Data compression vs data deduplication

Two ways to store less — shrink each item's bytes, or stop storing identical copies. They target different redundancy and often work together.

Two different “store less” strategies

Both cut storage and bandwidth, but attack different redundancy:

Compression — shrink data by encoding it more efficiently (remove redundancy within an item).
Deduplication — store only one copy of identical data and replace duplicates with references (remove redundancy across items).

Compression

Re-encode bytes so the same information takes less space — e.g. gzip/zstd on text, JPEG on images.

Scope: within a file/block.
Lossless (gzip, zstd, Brotli) — exact reconstruction; for text, logs, code.
Lossy (JPEG, MP4, MP3) — discard imperceptible detail for much smaller size; for media.
Cost: CPU to compress/decompress; a latency/CPU-vs-size trade-off.
Great when: individual items are internally redundant (text, logs, columnar data).

Deduplication

Detect identical chunks (by hashing them) and keep one physical copy; everything else points to it.

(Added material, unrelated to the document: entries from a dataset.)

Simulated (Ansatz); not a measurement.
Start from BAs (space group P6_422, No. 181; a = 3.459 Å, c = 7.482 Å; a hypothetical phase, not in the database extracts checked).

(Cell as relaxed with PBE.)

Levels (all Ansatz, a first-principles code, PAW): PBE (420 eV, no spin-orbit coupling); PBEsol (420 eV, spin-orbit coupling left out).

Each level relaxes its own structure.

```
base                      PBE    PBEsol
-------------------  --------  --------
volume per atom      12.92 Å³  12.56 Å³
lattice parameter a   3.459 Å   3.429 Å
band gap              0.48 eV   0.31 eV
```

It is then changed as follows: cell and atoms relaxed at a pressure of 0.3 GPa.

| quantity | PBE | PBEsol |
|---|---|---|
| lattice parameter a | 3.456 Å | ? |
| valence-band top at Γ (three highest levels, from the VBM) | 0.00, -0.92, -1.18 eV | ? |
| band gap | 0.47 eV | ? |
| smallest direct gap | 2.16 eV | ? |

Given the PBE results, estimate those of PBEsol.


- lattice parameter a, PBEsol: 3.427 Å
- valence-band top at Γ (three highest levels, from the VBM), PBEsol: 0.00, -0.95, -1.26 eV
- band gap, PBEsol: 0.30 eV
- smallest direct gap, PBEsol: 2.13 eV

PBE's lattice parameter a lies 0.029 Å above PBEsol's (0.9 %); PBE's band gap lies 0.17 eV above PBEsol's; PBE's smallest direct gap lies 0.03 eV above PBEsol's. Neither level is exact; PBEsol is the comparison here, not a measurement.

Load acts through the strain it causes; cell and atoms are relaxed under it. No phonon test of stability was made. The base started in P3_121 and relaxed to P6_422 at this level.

Scope: across files / the whole dataset.
File-level (whole identical files) or block-level (identical chunks within different files — far more effective).
Cost: maintaining a hash index of chunks; lookup on every write.
Great when: the same data repeats across many items — backups (yesterday ≈ today), VM images, a file-sync service where many users store the same file.

The side-by-side

	Compression	Deduplication
Removes redundancy	Within an item	Across items
Mechanism	Re-encode bytes	Reference shared copies
Best on	Internally redundant data	Repeated/duplicate data
Cost	CPU	Chunk hash index + lookups

They compose

You typically dedupe, then compress the unique chunks — eliminate repeated chunks first, then squeeze what’s left. Backup systems and cloud storage do exactly this to maximize savings.

The interview cue

Reach for these in storage-heavy designs (Dropbox, S3, backups, a CDN): “Files are chunked and deduplicated so the same file uploaded by a million users is stored once; unique chunks are then compressed. Dedup also slashes upload bandwidth — the client can skip sending chunks the server already has.” Knowing which redundancy each targets — and that they stack — is the signal.